4. Charliecloud command reference

This section is a comprehensive description of the usage and arguments of the Charliecloud commands. Its content is identical to the commands’ man pages.

4.1. ch-build

Wrapper for docker build that works around some of its annoying behaviors.

4.1.1. Synopsis

$ ch-build -t TAG [ARGS ...] CONTEXT

4.1.2. Description

Build a Docker image named TAG described by Dockerfile ./Dockerfile or as specified. This is a wrapper for docker build with various enhancements.
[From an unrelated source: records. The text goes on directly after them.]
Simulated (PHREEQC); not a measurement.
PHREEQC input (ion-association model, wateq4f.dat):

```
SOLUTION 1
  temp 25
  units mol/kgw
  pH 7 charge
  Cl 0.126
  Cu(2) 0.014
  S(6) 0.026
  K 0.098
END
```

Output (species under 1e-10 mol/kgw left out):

Sudo privileges are required to run the docker command.

Arguments:

--file
Dockerfile to use (default: ./Dockerfile)
-t
name (tag) of Docker image to build
--help
print help and exit
--version
print version and exit

Additional arguments are accepted and passed unchanged to docker build.

4.1.3. Improvements over plain docker build

ch-build adds the following features to docker build:

  • If there is a file Dockerfile in the current working directory and -f is not already specified, add -f $PWD/Dockerfile.
  • Pass the HTTP proxy environment variables through with --build-arg.

Note

The suffix :latest is somewhat misleading, as neither ch-build nor bare docker build will notice if the base FROM image has been updated. Use --no-cache to make sure you have the latest base image, at the cost of rebuilding every layer.

4.1.4. Examples

Create a Docker image tagged foo and specified by the file Dockerfile located in the current working directory. Use /bar as the Docker context directory:

$ ch-build -t foo /bar

Equivalent to above:

$ ch-build -t foo --file=./Dockerfile /bar

Instead, use the Dockerfile /baz/qux.docker:

$ ch-build -t foo --file=/baz/qux.docker /bar

Note that calling your Dockerfile anything other than Dockerfile will confuse people.

4.2. ch-build2dir

Build a Charliecloud image from Dockerfile and unpack it.

4.2.1. Synopsis

$ ch-build2dir CONTEXT DEST [ARGS ...]

4.2.2. Description

Build a Docker image as specified by the file Dockerfile in the current working directory and context directory CONTEXT. Unpack it in DEST.

Sudo privileges are required to run the docker command.

This runs the following command sequence: ch-build, ch-docker2tar, and ch-tar2dir but provides less flexibility than the individual commands.

Arguments:

CONTEXT
Docker context directory
DEST
directory in which to place image tarball and directory
ARGS
additional arguments passed to ch-build
--help
print help and exit
--version
print version and exit

4.3. ch-docker2tar

Flatten a Docker image into a Charliecloud image tarball.

4.3.1. Synopsis

$ ch-docker2tar IMAGE OUTDIR

4.3.2. Description

Flattens the Docker image tagged IMAGE into a Charliecloud tarball in directory OUTDIR.

Sudo privileges are required to run docker export.

Additional arguments:

--help
print help and exit
--version
print version and exit

4.3.3. Example

$ ch-docker2tar hello /var/tmp
57M /var/tmp/hello.tar.gz
$ ls -lh /var/tmp
-rw-r-----  1 reidpr reidpr  57M Feb 13 16:14 hello.tar.gz

4.4. ch-fromhost

Inject files from the host into an image directory.

4.4.1. Synopsis

$ ch-fromhost [OPTION ...] [FILE_OPTION ...] IMGDIR

4.4.2. Description

Note

This command is experimental. Features may be incomplete and/or buggy. Please report any issues you find, so we can fix them!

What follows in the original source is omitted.